Data Flow Analysis Applications I

Layout of these lectures:

  • Overview of Data Flow Analysis
  • Preliminaries of Data Flow Analysis
  • Reaching Definitions Analysis
  • Live Variable Analysis
  • Available Expression Analysis

Overview

Data Flow Analysis –> How Data flows on CFG? –> How application-specific Data Flows through the Nodes and Edges of CFG( a program ) ?

Recall 1st lecture:

  • We will do abstraction regarding the application-specific data (Like sign abstraction)
  • Over-approximation will occur in the flow process to guarantee soundness.(for most static analysis, which is called may analysis)
    • In contrast, must analysis refers to algorithms that output information that must be true(under-approximation)

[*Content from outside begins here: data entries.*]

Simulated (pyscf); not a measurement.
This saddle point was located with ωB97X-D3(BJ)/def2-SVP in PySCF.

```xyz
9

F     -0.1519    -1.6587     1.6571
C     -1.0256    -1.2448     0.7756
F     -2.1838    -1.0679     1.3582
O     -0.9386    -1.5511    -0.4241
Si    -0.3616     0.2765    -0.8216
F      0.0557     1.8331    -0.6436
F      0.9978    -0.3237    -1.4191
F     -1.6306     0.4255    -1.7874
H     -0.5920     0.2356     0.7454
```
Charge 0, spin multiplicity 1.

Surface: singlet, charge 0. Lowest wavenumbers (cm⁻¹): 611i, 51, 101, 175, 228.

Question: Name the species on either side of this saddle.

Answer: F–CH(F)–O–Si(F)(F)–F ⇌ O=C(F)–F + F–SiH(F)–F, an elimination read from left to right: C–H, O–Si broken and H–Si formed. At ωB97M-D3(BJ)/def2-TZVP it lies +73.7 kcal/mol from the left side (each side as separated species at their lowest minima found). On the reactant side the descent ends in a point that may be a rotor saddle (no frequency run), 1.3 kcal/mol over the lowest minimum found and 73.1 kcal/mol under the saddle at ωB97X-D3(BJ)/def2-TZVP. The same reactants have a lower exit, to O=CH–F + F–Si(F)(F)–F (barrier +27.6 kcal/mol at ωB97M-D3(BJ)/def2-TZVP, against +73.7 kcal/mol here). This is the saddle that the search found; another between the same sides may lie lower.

Node(BBs/statements) –> Transfer function in nodes

Edges(control flows)–> Control-flow handling (merge/union)

Preliminaries of Data Flow Analysis

Input and output states

  • Each execution of an IR statement transforms an input state to a new output state.
  • The input (output) state is associated with the program point before (after) the statement.

(This is quite similar to the state machine abstraction mentioned in OS, which is taught by Yanyan Jiang.)

graph TD;
	1[S1]
	2[S2]
	3[S3]
	1-->3
	2-->3

$$ In[S_3] = OUT[S_1] \and OUT[S_2] $$

In each data-flow analysis application, we associate with every program point a data-flow value that represents an abstraction of the set of all possible program states that can be observed for that point.

Data-flow analysis is to find a solution to a set of safe-approximation-directed constraints on th IN[s]’s and OUT[s]’s, for all statements s.

  • Constraints based on semantics of statements (transfer function)
  • Constraints based on the flows of control

Forward analysis

$$ OUT[s] = f_s[IN[s]] $$

Backward analysis

$$ IN[s] = F_s(OUT[s]) $$

We can just convert the CFG to turn backward analysis to forward analysis. (Details not mentioned here)

Control flow within a BB

$$ IN[s_{i+1}] = OUT[s_{i}] $$

for all i = 1, 2, … , n-1

Control flow among BBs

$$ IN[B] = IN[s_1] $$

$$ OUT[B] = OUT[s_n] $$

Forward: $$ OUT[B] = f_B(IN[B]) $$ Where $$ f_B = f_{s_{n}} (f_{s_{n-1}}(…f_{s_{1}})) $$

$$ IN[B] = \and \space OUT[P] $$ where P is a predecessor of B

The backward version is similar to forward version, not listed here.

Reaching Definitions Analysis

Declaration:

  • Issues not covered here
    • Method Calls
      • Only intra-procedural CFG
    • Aliases
      • Variables have no aliases

A definition d at program point p reaches a point q if there is a path from p to q such that d is not ‘killed’ along the path.

  • A definition of a variable v is a statement that assigns a value to v
  • Killed : A new definition of v appears on the path
  • Can be used to detect possible undefined variables. (Introduce a dummy definition for every v at the entry point)
    • This is a may analysis

Abstraction

  • Data Flow Values/Facts
  • The definitions of all variables in a program
  • Can be represented by bit vectors

Safe approximation

  • Transfer function
  • Control flow

We can try to understand safe approximation with the following example:

This statement ‘generates’ a definition D of variable v and kills all the other definitions before that define v.

  • Transfer function $$ OUT[B] = gen_B \cup (IN[B] - kill_B) $$

  • Control flow $$ IN[B] = \cup \space OUT[P] $$ where P is a predecessor of B

We can note that in our definition of control flow, a definition reaches a program point as long as there exists at least one path along which the definition reaches.

Algorithm of Reaching Definitions Analysis

  • Input: CFG
  • Output: IN[B] and OUT[B] for each basic block B
  • Method:
    • OUT[entry] = empty set
    • for each basic block B\entry
      • OUT[B] = empty set
    • while changes to any OUT occur
      • for each basic block B\entry
        • update IN[B] and OUT[B]
      • End for
    • End while

For some analysis, OUT[entry] is not defined as empty set, in which situation we can easily change this template algorithm to satisfy those requirements.

The initialization of OUT[B] will be introduced in later lectures. Remember that we are doing may analysis here

Proof of correctness:

  • Partial correctness
    • Can be achieved with another iteration.
  • Termination
    • gens and kills remain unchanged
    • when more facts flow in IN[S], the more facts either
      • is killed, or
      • flows to OUT[S]
    • When a fact is added to OUT[S], through either gens, or survivors, it stays there forever
    • OUT[S] never shrinks